Klopp had warned that he would tailor Liverpool’s approach in the final weeks of the campaign, with results reflecting a more pragmatic patterns, results like 2-1, 1-0, 1-0, 1-2, 1-0 and now, 0-0. Perhaps if Liverpool had a striding figure such as van Dijk – someone who when fit hoovers up defensive space with his pace – Liverpool would be going for it a bit more, leaving more gaps in the pursuit of goals.

Without Sadio Mané’s pace and without Jordan Henderson’s setting the tempo Liverpool’s midfield needs in order to overwhelm, it seems as though Klopp has decided that patience could just about get Liverpool the outcomes they require to achieve campaign objectives.

It is a risky strategy but it might just work because games are running out for the teams chasing Liverpool, who might still be able to secure Champions League football as early as next week with a victory at West Ham.

If that were to happen, it will mean that Liverpool will have limped towards their target and that – even with disappointments like poor home results against Swansea City, Bournemouth, Crystal Palace and Southampton – will represent progress, without inflating expectation to such unreasonable levels that it eventually crushes the players later on. Liverpool will have never done it this way around: to seem like they could be champions, to fall away – but still move forward and get roughly to where they want to be.

Fail, though, and parallels might be drawn with Gérard Houllier’s first full season in charge, 1999/2000. Like Klopp, Houllier was also attempting to shift perceptions about the determination and resilience of his players and like Klopp, Houllier had taken full control of the team eighteen months before.

Under Houllier, Liverpool had been second with five games left to play but the goals dried up and when the season drew to a conclusion, Liverpool had failed to score again.

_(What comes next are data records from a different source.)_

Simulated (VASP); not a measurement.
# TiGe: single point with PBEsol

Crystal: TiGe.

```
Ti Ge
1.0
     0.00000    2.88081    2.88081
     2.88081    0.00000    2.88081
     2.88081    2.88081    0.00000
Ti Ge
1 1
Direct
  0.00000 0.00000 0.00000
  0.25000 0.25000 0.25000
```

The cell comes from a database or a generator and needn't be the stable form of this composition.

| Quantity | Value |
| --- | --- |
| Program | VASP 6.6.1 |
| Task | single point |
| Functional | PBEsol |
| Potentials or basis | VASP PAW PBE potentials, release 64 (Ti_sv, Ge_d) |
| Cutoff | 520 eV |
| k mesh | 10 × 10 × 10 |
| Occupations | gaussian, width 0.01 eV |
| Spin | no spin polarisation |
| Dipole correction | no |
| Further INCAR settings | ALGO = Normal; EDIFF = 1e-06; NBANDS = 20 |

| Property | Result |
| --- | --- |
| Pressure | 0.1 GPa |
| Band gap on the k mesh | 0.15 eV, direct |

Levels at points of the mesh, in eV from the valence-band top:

One of the opponents in that miserable run was Southampton who left Anfield with a 0-0 draw. Similarly, Liverpool faced a team with the spectre of relegation looming over their shoulder on the final day in Bradford City.

Two weekends from now Middlesbrough visit Merseyside and though they are almost down, they do not know they are down yet. And so, Middlesbrough could be the difference between Liverpool's ability to sign van Dijk or not.